Out and about in Orava
Orava, Slovakia and Zakopane, Poland
Moving on from Podlesok, our next campsite is just outside the town of Namestovo and directly on the Orava reservoir, the largest man-made lake in Slovakia. It’s so lovely to be on the lakeshore and have plenty of gulls for company! His Lordship even managed to persuade Herself to join us on a boat trip on the lake, with a visit to Slanicky Ostrov island. The 18th century Roman Catholic church there is all that remains of the village of Slanica, one of several villages which were flooded when the dam was completed in 1954. I enjoyed the exhibition of folk art in the church, especially the wooden figures. Well, I would, wouldn’t I? It figures.

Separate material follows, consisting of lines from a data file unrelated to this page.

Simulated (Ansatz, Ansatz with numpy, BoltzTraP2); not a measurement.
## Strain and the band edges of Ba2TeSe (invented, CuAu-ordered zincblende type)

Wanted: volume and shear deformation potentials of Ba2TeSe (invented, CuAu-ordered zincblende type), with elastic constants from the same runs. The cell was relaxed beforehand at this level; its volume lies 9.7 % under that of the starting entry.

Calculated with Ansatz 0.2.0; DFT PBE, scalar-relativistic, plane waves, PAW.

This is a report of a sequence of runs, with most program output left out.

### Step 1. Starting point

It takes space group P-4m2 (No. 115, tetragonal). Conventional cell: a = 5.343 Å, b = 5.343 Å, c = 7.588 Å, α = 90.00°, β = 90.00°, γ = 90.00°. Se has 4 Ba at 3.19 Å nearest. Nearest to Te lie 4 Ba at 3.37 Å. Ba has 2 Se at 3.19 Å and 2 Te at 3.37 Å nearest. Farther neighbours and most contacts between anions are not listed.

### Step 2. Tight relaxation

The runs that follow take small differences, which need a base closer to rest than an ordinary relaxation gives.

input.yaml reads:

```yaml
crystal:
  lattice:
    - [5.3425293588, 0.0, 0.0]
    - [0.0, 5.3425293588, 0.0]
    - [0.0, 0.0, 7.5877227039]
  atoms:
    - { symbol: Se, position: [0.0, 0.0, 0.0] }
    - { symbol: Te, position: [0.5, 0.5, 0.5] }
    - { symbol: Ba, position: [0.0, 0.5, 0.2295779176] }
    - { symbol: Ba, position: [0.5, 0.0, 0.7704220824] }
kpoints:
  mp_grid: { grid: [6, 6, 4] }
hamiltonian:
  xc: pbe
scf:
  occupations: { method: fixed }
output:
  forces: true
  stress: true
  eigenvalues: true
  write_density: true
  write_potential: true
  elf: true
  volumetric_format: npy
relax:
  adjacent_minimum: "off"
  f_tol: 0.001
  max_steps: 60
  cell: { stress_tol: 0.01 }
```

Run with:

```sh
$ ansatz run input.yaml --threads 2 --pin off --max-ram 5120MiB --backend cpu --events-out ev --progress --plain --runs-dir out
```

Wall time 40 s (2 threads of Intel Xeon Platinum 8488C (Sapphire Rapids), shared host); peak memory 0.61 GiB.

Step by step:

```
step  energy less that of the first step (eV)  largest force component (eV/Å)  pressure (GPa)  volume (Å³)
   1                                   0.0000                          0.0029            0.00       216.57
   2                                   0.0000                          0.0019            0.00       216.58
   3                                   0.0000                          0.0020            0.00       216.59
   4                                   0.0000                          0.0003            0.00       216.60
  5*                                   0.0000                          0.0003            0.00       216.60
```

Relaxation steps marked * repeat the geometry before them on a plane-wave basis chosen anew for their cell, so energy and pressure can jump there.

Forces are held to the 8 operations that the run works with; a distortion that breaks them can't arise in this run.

After the Wooden Road and wooden churches, in this area, we also found plenty of wooden houses. The village of Podbiel has no fewer than 47 traditional Bobrova rala log houses dating from the 19th and early 20th centuries. They certainly look very cosy. If I were a human, this is the type of house I would live in! Of course, being wooden myself, I suppose I am a little biased.
One of the most beautiful of the famous Slovakian wooden churches on the UNESCO World Heritage list is just down the road from us in Tvrdošín. This Gothic Roman Catholic church, All Saints, dates back to the 15th century, but was rebuilt in Renaissance style in the 17th Century. That’s still pretty ancient though, and the recent restoration job is excellent. I love the fact that the baroque altar is not painted, so you can truly appreciate the quality of the carving and the texture of the wood. What an impressive interior! And the exterior, of course, is simply lovely.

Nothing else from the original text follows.